I had a really interesting conversation with a professor at work on Friday. He was saying how he'd decided to leave the college and move on, and how he'd developed this nomadic lifestyle of saving up like 50,000 dollars, taking a job somewhere interesting (he'd just come from Hawaii), living off his savings until he got settled in, build the savings back up while he worked, and move on (he was planning on heading to Spain next). He said that, at his age (mid 50's) he didn't expect to be unmarried, childless, and living place to place like he was, and for a while people sort of felt bad for him, and he felt bad for himself too. But now, he was the envy of all his friends! (And me!)

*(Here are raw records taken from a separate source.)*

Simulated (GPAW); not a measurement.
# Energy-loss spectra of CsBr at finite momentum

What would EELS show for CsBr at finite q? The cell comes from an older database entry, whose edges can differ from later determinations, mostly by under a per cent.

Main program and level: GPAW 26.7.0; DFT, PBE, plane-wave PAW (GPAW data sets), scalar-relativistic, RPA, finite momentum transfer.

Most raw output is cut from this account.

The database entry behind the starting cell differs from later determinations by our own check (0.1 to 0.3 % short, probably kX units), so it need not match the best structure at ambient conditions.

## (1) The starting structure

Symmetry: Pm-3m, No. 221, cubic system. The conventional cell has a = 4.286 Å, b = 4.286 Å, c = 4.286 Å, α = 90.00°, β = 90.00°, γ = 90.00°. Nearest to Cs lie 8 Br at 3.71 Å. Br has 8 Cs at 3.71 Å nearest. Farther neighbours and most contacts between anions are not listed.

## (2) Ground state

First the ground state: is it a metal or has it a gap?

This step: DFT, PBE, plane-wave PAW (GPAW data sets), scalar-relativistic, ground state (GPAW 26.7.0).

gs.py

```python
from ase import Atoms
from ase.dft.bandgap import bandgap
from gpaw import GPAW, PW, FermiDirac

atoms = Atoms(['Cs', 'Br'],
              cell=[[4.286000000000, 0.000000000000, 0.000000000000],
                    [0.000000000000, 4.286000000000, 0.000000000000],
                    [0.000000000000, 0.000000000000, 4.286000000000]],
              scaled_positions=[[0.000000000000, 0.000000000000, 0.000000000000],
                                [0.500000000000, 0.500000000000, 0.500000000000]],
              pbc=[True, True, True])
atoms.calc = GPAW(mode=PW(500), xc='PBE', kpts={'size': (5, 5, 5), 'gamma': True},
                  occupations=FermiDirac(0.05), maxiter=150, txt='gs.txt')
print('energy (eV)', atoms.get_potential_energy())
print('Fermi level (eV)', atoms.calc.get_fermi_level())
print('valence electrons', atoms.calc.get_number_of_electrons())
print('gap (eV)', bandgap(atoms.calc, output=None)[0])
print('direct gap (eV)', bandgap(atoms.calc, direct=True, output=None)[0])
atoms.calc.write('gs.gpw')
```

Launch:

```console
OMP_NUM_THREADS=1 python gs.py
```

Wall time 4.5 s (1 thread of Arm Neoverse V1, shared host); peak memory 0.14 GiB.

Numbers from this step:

So we started talking about families and marriage and single parents and communities and he said something about single moms that kind of bugged me, something about how it wasn't natural for them to be alone. I explained to him about how I've done my best to create an extended family for my children by staying close with both sets of grandparents, and by having cousins and friends over as much as possible. I told him about my Thursday night ladies' night (if I haven't ever mentioned it, my girlfriends come over every Thursday for dinner, drinks and tv) and my cookouts and how my kids are close and comfortable with an extended "family" of people who care about them. And I told him I thought this was just as good as having a husband.
And you know what he said? He said, "Just as good? It's better." He went on to say how many married people are isolated in their marriage, how they don't spend time with friends and their relationship revolves around their children. He felt, and I can see why this would be true, that this model of the family: one dad, one mom, 2.5 kids, evolved as people moved out of villages and into suburbs, where there is no town square, no central spot for congregation, no connection with the community you live in. You know that expression "it takes a village to raise a child"? Some families have lost their village, if that makes sense.
And for me, I may have lost my husband, my partner, but I reconstructed my village. And villagers, since many of you read this, I love you.
3 comments:
That's awesome, Jaime. I have a husband, and the kids, and absolutely no village. I can totally see what I'm missing out on. Sounds like you're doing okay!!!
Ditto to what Kimberli said. I love my little family, but I have had a really hard time making friends in the last few years. We try to reach out... People seem so sequestered.
i'm glad to be a member of the village! thanks for having us. we need you as much as you need us.